Rosselló’s resignation and the massive protests surrounding it brought the bright spotlight of international media for a few weeks, before attention inevitably turned away. It was a familiar dynamic to freelance journalist and educator Ed Morales, who, in his new book Fantasy Island: Colonialism, Exploitation, and the Betrayal of Puerto Rico, explains how the island’s colonial status and the ways its economy was set up as a captive market for US corporations led to its modern day debt crisis and the neoliberal austerity measures that have followed.

Morales, the son of Puerto Ricans who moved to New York, has been writing about the island since the 1980s. Today he publishes primarily at The Nation. He recently spoke with Mother Jones about his new book, saying he wrote it, in part, to help mainstream audiences learn what America’s ongoing colonialism means for his homeland.

Why is this book timely now, as we come up on the two-year anniversary of Hurricane Maria?

Too much of the media picture—whether it’s mainstream or even beyond the mainstream—focuses on the last five years or so and the onset of the debt crisis in their analysis of Puerto Rico. A lot of problems we have in interpreting current events suffer from a lack of historical context. One of the early revelations I had was looking at the book by Kim Phillips-Fein about the New York City debt crisis that I lived through as an adolescent, and seeing so many parallels to the criticism of the local government here, for running up the debt that they did, and seeing how what they were trying to do is protect a working class in New York, by giving them educational institutions and parks, which is what the American Dream is supposed to be about, at least in an urban context. Policy came out of this desire to maintain and nourish a working in a middle class, both in the United States and in Puerto Rico, that brought the analysis of the trajectory of both countries histories together.

The way that the media often portrays Puerto Rico is this strange place that’s somehow attached to the US—and we don’t really quite know how that happened, or how it got into trouble—when all along it’s been very intimately related. My whole life I’ve also been sort of obsessed with how Puerto Rico has had a kind of a media blackout. I’ve been reporting about Puerto Rico since the late 80s and found an incredible indifference from editors, or lack of knowledge. Really, it’s only been in the last few years that interest has increased, and then the early reporting about the debt crisis was entirely in the financial trade publications and had a really narrow point of view about what was going on. It was just based on the interest of US investors.

How has the framing of the Puerto Rico story by mainland journalists affected the lives of Puerto Ricans?

The lack of any narrative about how it got into its debt crisis contributed a lot to the inaction of the Democrats and the Obama administration and what the implications of the undemocratic fiscal oversight and management board would be for a society that thought of itself as a functioning democracy.

The narrative was that the Democrats don’t want to be perceived as giving Puerto Rico a bailout. And that that was the main political motivation for not looking into different ways of approaching the debt crisis. Bernie Sanders suggested buying up some of the debt, negotiating themselves with Wall Street giving Puerto Rico new debts on better terms—none of that. There was no pressure on Obama or the Democrats to maybe come up with alternative solutions to creating the fiscal oversight and management board.

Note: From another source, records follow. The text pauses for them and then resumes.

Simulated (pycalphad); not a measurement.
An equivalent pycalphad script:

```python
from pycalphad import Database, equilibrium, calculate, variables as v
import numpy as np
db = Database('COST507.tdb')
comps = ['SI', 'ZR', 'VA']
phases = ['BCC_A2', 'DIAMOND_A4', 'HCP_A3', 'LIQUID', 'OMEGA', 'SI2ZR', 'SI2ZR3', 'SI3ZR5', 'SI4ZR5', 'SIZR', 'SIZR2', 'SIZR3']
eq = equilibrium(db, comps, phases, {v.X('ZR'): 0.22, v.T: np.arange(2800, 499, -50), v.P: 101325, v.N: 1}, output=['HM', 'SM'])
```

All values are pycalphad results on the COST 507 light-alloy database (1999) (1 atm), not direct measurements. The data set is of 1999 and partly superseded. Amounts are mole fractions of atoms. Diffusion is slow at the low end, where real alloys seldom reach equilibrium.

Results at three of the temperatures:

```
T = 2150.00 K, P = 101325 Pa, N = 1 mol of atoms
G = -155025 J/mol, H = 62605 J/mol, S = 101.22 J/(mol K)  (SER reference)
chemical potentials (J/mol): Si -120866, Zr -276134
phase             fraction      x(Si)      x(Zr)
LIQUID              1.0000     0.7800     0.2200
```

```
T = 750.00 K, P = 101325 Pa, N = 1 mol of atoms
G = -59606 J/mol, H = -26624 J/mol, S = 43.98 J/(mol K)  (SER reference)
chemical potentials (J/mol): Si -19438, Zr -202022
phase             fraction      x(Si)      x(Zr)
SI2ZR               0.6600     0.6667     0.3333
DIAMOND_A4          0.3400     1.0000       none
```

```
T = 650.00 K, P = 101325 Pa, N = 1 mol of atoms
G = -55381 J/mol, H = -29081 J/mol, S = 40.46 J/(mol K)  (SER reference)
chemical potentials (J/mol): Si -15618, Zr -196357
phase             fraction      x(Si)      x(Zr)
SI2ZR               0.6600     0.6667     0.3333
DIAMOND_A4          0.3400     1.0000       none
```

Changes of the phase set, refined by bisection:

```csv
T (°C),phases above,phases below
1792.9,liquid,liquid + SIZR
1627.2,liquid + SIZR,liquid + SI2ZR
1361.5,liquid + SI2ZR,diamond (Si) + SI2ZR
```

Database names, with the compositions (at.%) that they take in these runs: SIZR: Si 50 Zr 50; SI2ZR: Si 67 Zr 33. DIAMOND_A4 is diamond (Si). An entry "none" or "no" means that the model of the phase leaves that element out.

Even then the narrative, as I described in the book, was that this was supposedly an act of compassion. Technically, it did have the effect of freezing payments for a period of time and avoiding the numerous lawsuits that didn’t have to be faced separately. But we’re seeing it already. This deal will require Puerto Ricans to be paying that debt off for 40 years at the expense of what could be considered essential services.

Who is this book for?

I wrote it for Puerto Ricans in the mainland, and for Puerto Ricans in general to try to give a long arc, a narrative context, for what the island has gone through. I don’t want to sound like I’m going to be educating people in Puerto Rico because, of course, that’s always interpreted in a negative way, as someone who doesn’t live there, someone from the diaspora. I try to be as compassionate as possible indoctrinating myself and becoming a Puerto Rican, which I am anyway, but most Nuyoricans don’t know don’t know a lot of things about Puerto Rico: who is the mayor of San Juan, who’s in the Senate, who’s popular, or what the slang is. In a lot of ways, I think Puerto Rico’s own media has not given them enough information, with the exception of the Center for Investigative Journalism, which has opened up a lot of inquiries that now the different parts of the media are really digging into.

I also wrote it for Americans in general to to try to help them understand something that they have been given very little information about, that the US holds a colony and has held one for over 100 years. The policies that are being enacted in Puerto Rico could be a dry run for states that are in fiscal trouble right now, something that should set off alarm bells for mainstream Americans. This way of dealing with municipal debt, which, unless you follow the financial press, is really one of the under-publicized, major issues about the economy. And we saw how it all blew up.

Every time something about what’s happening in Puerto Rico makes it into the mainstream consciousness there are inevitably comments from people who don’t live there that reflect total ignorance. Do you see that too?

Yeah, the US treats these places as extra-constitutional places where they don’t necessarily have to apply the Constitution. Not all of the people who live in these places are US citizens, but many of them are US citizens who really don’t have the full protection of the Constitution. It’s sort of an experimental population, where the US can arbitrarily pose things where actually US citizens are not protected. So that’s very disruptive of the American exceptionalist myth that most people in the US believe. These are examples of places where democracy is distorted. And the people who are doing the distorting is Congress as an extension of the American people.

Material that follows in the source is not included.